Study: Students Using Cellphones to Cheat


As millions of students prepare to go back to school across America in a few weeks, most of them will be bringing a wave of technology that is becoming a losing battle for teachers and school administrators. The prevalence of smart phones, laptops and other connected devices in classrooms has created a whole new problem for the age-old efforts by teachers to make students sit still, pay attention and not cheat.

According to a new survey of over 1,200 high school students in the U.S. by McAfee Security, use and abuse of technology on campus is rampant. The survey finds one-in-three high schoolers admit to using a smart phone or other electronic device to cheat in class, while six-in-ten are aware of other students using devices to cheat. In addition, 31-percent of high school students have been able to thwart security restrictions to access banned content or sites in the classroom.

The results are not necessarily surprising, considering the growing attachment between people and connected devices. Gary Davis, Chief Consumer Security Evangelist with McAfee, says use of social media is perhaps the biggest challenge in trying to keep students alert in class. "The distraction factor of social media, I think is the thing that we have to kind of double-click on as a society," he tells KTRH. "What can we be doing as school administrators, teachers, parents, to work with our kids to understand there's a time to interact with social media and there's a time to be focused on your studies, and you need to understand that distinction."

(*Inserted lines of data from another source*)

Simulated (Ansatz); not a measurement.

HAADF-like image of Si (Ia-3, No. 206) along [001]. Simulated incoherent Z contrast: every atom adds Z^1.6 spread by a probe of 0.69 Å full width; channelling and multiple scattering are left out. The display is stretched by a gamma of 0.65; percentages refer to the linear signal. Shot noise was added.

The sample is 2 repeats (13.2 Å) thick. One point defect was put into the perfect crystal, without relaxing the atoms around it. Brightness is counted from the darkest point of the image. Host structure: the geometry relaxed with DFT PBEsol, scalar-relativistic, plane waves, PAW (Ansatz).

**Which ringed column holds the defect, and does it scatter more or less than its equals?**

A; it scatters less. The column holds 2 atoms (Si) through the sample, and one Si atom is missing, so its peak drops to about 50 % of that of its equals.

There is no easy solution for the out-of-control use of technology by today's young generation, but Davis believes adults must be proactive and take the issue seriously. "It really has to be a combination of teachers working with parents to have an ongoing dialogue with their kids," he says. "I think that is the most important thing we can be doing today to help curb some of these bad behaviors like cyberbullying, using your devices for cheating, and things like that."